Science

"The Cow": Star Collapse Could Be First-Ever Observed Birth of Black Hole

In June, a luminous celestial event set the astronomy community buzzing with excitement. The brilliant anomaly, bursting with light 200 million light years away in a distant dwarf galaxy, made it quite unlike a typical exploding star, and scientists have been questioning what the phenomenon could be ever since. Now, astronomers have realized that they captured the exact moment a star collapsed — and perhaps the birth of a black hole or neutron star — for the very first time.

The collapsing star, named AT2018cow — or “the Cow” because of the randomized three-letter naming system used by Astronomer’s Telegram, the online service that first posted about the discovery — was completing the quintessential step before evolving into a compact object, like a neutron star or a black hole. Kate Alexander, Ph.D., a NASA Einstein Fellow at Northwestern University, tells Inverse that the Cow is “highly unusual in many ways.”

“It was incredibly bright, and it got brighter incredibly fast — both of which are hard to explain with typical models of stellar death,” Alexander says. “When most stars die, the resulting supernova takes weeks to reach its peak brightness. AT2018cow reached peak brightness in just a few days and is one of the brightest supernovae ever discovered.”

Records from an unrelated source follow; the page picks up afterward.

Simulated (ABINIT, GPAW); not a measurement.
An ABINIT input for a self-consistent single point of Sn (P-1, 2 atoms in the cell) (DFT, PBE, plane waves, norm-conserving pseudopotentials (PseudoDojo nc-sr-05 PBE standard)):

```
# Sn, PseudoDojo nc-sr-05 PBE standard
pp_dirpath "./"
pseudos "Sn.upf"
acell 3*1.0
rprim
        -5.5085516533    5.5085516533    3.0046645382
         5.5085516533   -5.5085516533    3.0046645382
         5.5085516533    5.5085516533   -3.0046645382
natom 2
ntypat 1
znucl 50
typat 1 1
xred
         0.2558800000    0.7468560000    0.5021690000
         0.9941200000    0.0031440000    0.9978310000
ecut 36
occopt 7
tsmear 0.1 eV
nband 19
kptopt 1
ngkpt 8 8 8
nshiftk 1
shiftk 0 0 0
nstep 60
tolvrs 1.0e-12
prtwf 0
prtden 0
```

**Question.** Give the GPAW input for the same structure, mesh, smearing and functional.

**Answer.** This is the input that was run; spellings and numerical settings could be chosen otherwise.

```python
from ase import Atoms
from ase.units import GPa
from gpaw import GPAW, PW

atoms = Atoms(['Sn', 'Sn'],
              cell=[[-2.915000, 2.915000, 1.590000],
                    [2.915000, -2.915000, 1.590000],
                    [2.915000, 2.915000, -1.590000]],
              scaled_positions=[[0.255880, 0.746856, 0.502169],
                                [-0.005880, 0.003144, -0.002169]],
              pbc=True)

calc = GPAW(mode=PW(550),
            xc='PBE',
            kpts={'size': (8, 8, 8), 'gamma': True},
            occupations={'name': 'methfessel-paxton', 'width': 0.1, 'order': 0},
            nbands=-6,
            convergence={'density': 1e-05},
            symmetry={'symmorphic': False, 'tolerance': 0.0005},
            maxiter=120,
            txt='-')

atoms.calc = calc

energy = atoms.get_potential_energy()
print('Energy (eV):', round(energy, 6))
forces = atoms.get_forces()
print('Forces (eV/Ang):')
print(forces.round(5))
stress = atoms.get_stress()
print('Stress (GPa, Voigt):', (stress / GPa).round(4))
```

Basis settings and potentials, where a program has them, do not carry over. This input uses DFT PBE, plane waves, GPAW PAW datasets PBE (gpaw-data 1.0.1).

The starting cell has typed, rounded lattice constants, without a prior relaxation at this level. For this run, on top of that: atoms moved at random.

Alexander is part of the team that’s proposing that “the Cow” was a star’s collapse. They presented their theory Thursday at the 23rd meeting of the American Astronomical Society in Seattle, Washington, but the study detailing their research is not yet published.

When AT2018cow was first detected by the Hawaii-based ATLAS survey, Alexander and co-author Deanne Coppejans, Ph.D., a postdoctoral associate at Northwestern University, set up and processed the radio observations made at the Very Large Array telescope in New Mexico.

A look at "The Cow" 200 million light years from Earth.

Raffaella Margutti/Northwestern University

These radio observations, Coppejans tells Inverse, were an “important piece of the puzzle” that AT2018cow represented. They revealed that the velocity of the blast wave the Cow launched into space was about 10 percent the speed of light and that the density of the environment around it was much higher than seen around typical massive stars. This high density refuted the idea that it was a disruption of a star around an intermediate-mass black hole, a theory other astronomers had posited.

"Nearly every telescope in the world that could reach it was observing it.

“It was incredibly exciting working on this project,” Coppejans tells Inverse. “Nearly every telescope in the world that could reach it was observing it. But while most groups only had observations at specific wavelengths, our group had observations from radio to gamma-ray wavelengths.”

Each new observation revealed to the team a different aspect of the Cow. Observations made by X-ray, radio, and light revealed that it’s powered by a strong central “engine” — either a new neutron star or a black hole. This so-called engine pumped new energy into the explosion for months. It’s no wonder its brightness was so unusual compared to that of other stellar deaths.

Coppejans says that while scientists know that explosions of massive stars form neutron stars and black holes, AT2018cow represents the first time scientists actually captured the process happening.

“Usually there is so much material blown out into space by the explosion that it blocks out view of the compact object left behind,” she explains. “However, AT2018cow was nearby, bright, and ejected very little material, so we were able to detect the remnant compact object for the first time.”

And in the aftermath of this star death, advances in data processing and worldwide telescope surveys allowed astronomers across the planet to examine AT2018cow’s unusual properties at a quick and detailed pace. Typically, stellar explosions are discovered when they are several days old — but the attention surrounding AT2018cow when it was first spotted was almost immediate. Their rich dataset, says Alexander, is ultimately what allowed the team to “uncover the true uniqueness of AT2018cow.”